Have you ever thought of just pruning the fabric panel to give yourself more creative license?

If you look up the word “prune” in the dictionary, it suggests “cutting off parts for a better shape or more fruitful growth.” Pruning the panel does just that — it provides a better shape for you to grow your project in a unique, appealing way.

Try Pruning a Fabric Panel!

In the fabric panel shown below, the border, some sky and grass were removed to make the wild horses stampede across the quilt. The panel became more elongated and horizontal with greater emphasis on the horses. Instead of the 42″ x 36″ panel I began with, it became a 30 1/2″ x 14 1/2″ panel.

It is important to extend the horse’s head, leg and tail beyond the 30 1/2″ measurement. By removing the superfluous matter, I could focus on the magnificent horses, and as I pieced the quilt, I allowed a horse’s head, leg and tail (plus 1/4″ for turning under) to spill over onto the added Nine-Patch blocks. The pruning also gave me pieces of the original panel to strategically place in the added Nine-Patch blocks, giving a pleasing color transition on the approximately 52″ x 62″  finished quilt.

Instead of horses confined by green/burnt orange borders, the horses have the “run of the quilt.”

So, buy that favorite panel you’ve been eyeing, and literally cut outside the box. Prune your panel and turn it into a truly  original quilt.

Creating a Pruned Fabric Panel Quilt

The sample fabric panel was pruned to a 301/2″ x 141/2″ panel. By eliminating the first row of blocks and sashing strips above and below the panel shown in the Placement Diagram, this border design would work with a 301/2″ x 301/2″ panel.

Other fabric panel sizes may be used by moving units around, or by changing their sizes. That’s what makes pruning panels so much fun — their size can be changed in so many ways.

The following is a quick overview of how to make the sample horse quilt that can be used as an inspiration of how to prune the panel of your choice and grow your own panel-based quilt.

INSTRUCTIONS: Pruning Your Panel

Step 1. Select a fabric panel. Measure the length and width. Examine it with the idea that you want to change it in size to fit your needs and to make a unique quilt. Remember that the size should be divisible by a number that will make an even-sized block. Don’t prune the panel until you complete your plan. Note: Most of the blocks used in the quilt shown finish at 6″ square.
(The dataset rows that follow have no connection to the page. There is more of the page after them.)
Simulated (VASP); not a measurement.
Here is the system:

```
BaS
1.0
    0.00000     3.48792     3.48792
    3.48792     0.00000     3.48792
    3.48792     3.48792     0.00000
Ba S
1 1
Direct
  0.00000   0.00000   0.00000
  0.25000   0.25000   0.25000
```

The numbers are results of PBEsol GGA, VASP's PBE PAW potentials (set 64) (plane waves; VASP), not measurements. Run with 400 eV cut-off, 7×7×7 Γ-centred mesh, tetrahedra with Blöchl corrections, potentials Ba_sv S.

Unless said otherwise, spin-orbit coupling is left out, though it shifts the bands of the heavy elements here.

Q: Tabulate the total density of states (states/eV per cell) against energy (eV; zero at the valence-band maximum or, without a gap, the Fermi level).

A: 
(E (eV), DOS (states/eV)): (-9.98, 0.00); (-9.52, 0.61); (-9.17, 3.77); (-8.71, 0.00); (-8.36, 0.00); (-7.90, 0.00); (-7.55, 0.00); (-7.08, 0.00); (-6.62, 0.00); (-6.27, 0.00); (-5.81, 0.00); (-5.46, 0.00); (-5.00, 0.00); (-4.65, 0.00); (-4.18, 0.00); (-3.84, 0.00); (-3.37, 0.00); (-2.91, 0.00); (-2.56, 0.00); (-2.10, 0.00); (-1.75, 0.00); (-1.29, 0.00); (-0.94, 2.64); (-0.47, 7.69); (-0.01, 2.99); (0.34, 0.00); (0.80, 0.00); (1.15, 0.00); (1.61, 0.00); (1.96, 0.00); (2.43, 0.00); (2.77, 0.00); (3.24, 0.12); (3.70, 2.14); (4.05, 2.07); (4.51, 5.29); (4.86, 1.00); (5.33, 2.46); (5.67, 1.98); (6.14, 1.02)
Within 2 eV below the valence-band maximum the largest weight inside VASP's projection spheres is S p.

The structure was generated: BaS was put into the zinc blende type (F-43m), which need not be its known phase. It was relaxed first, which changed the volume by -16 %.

Step 2. Once you decide on a composition for your altered panel, grab a piece of graph paper and a ruler, and draw that size to scale. This will give you the starting point for your finished quilt.

Step 3. Next, plan how you want to expand on the panel to make a larger quilt. If your pruned panel is wider than it is long, you may need to add size to the top and bottom of the panel using pieced or plain sashing strips or blocks.

Referring to the Placement Diagram of the sample shown you will see that a 1″-wide (finished size) sashing strip was added to the top and bottom of the panel. Parts of the pruned panel were used to create squares to make the Star and Square-in-a-Square blocks in the block rows above and below the panel. Another set of 1″wide (finished size) sashing strips were added above and below these block rows.

Step 4. Complete the graph-paper drawing, adding more blocks or strips to make a quilt that will fit your needs — a wall quilt, table runner, lap quilt or bed-size quilt.

Step 5. Figure out the sizes of the pieces to cut for each block or strip based on your graph-paper drawing. Using a clean drawing, add sizes to each section of the drawing, adding 1/2″ to each size to include a seam allowance.

Step 6. Select the fabrics for making the added blocks or strips. Choose colors that will match with the panel and some that will add contrast. For example, in the sample shown, parts of the trimmed panel were trimmed to make 2 1/2″ x 2 1/2″ squares, which were used in the Nine-Patch blocks that make rows around the panel.

Step 7. Figure out how many pieces and the sizes to be cut. For example, the sample uses 24 complete Nine-Patch blocks and four partial blocks that all use 2 1/2″ x 2 1/2″ squares. Each  of the complete Nine-Patch blocks uses nine squares — nine times 24 equals 216, the number of squares needed to complete the Nine-Patch blocks. There are four units that  have six 2 1/2″ x 2 1/2″ squares, adding 24 to the total. To complete all of these blocks you will need  240 (2 1/2″) squares.

Step 8. Once you have figured out everything you need and the sizes to cut, it’s time to cut everything, beginning with the panel. Trim it to size, leaving pieces to extend and spill over onto blocks or borders as described earlier.

Step 9. Complete the pieced units or blocks and stitch the units to the panel, leaving the extended parts loose. Press seams as you stitch.

Step 10. Turn under the edges of the extended panel elements and stitch in place to complete the top.

Step 11. Layer, quilt and bind.

Your Quilt Your Way

The head and part of a leg from the original horse panel were appliquéd to the surrounding Nine-Patch blocks. In this second sample, the lighthouse was trimmed from the original panel.  Notice how it also is extended out into the borders.  A second section has also been trimmed and placed (sailboat) outside of the borders. This gives a more dimensional look.